PHOTO: Zephaniah Waks (right) with his son Manny in December 2013. (AAP: Mal Fairclough, file photo)

The father of three boys sexually abused at the Yeshivah Centre in Melbourne renounced the ultra-Orthodox Chabad movement after his family was persecuted for going public about the abuse, the child sexual abuse royal commission has been told.

The hearing of the Royal Commission into Institutional Responses to Child Sex Abuse heard that two of Zephaniah Waks' sons were assaulted by convicted child abuser David Kramer, and the other son, Manny Waks, was assaulted by serial child abuser David Cyprys.
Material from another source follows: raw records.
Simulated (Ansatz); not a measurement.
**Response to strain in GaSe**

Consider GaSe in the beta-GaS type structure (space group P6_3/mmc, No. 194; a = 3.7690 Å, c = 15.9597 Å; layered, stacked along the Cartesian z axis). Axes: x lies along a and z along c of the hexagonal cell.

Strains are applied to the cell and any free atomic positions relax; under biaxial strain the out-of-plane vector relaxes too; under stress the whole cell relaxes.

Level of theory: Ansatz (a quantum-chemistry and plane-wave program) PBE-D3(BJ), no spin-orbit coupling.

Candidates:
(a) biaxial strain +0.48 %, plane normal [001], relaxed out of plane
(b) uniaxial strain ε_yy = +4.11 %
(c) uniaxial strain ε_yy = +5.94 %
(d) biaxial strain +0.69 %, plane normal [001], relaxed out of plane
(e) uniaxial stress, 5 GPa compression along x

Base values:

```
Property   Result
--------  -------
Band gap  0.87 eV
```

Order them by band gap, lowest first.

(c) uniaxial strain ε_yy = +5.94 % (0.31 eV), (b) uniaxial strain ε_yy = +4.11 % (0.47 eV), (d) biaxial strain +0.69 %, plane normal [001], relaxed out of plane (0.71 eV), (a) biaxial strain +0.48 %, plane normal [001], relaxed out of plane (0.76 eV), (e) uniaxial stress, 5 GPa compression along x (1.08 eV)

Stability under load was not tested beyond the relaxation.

The inquiry heard when Manny Waks told his father he had been abused by David Cyprys, he went straight to police.

"It was worse than the first case. It was very bad I thought I had failed him," Zephaniah Waks said.

He said when Manny went public about the abuse, it "sealed their fate".

Mr Waks was verbally attacked in the street by prominent members within the Chabad community.

"It was a new level. It was the next step," he told the hearing.

"It was very, very embarrassing and also I understood there was a war on now.

"I felt I was being openly attacked, other people [were] standing around and I am being demeaned in public and I could see it was only going to get worse.

"I had no reason to think my worse fears wouldn't be realised."

Zephaniah Waks testifies at the abuse royal commission in Melbourne

PHOTO: Mr Walks shaved his traditional beard when he renounced the Chabad movement. (ABC News)

Mr Waks explained the Yeshivah Centre was central to the lives of those in the ultra-Orthodox movement.

"As a member of the Chabad movement you had to send your children to that school, it was socially unacceptable not to," he said.

"Those who said you should have taken your children out, it wasn't that simple. You would have had to leave Australia."

Mr Waks explained the taboo of going to police under Jewish law.

"It almost always leads to shunning, intimidation ... disapproval of a family by the community would have dire consequences," he said.

"Doing anything about it ourselves was a no no."

Mr Waks has since renounced the Chabad movement, shaving off his long beard in protest.

He begged the Yeshiva community not to blame the victims and their families and to cooperate with police.

Mr Waks asked for support from the rabbis at the centre, but did not receive it.

'No-one was thinking about the kids'

Mr Waks told the inquiry he first raised the allegations of the abuse committed by David Kramer with principal rabbi, Abraham Glick, in the early 1990s.

He said Rabbi Glick told him Kramer wanted to be caught, had made admissions about the abuse and a psychologist was going to help him.

Mr Waks said a group of families planned to tell the Yeshivah College they would go to the police unless Kramer was fired.

"They were protecting the school at all costs, no-one was thinking about the kids," Mr Waks said.

The inquiry heard Kramer left the Yeshivah Centre and was given assistance to move to Israel.

Mr Waks said the head of Yeshivah, Rabbi Dovid Groner, told people it was not to be spoken about.

Counsel assisting the inquiry, Maria Gerace, told the hearing the Yeshivah Centre later told an Israeli institution not to hire Kramer as he had left Melbourne "under a cloud".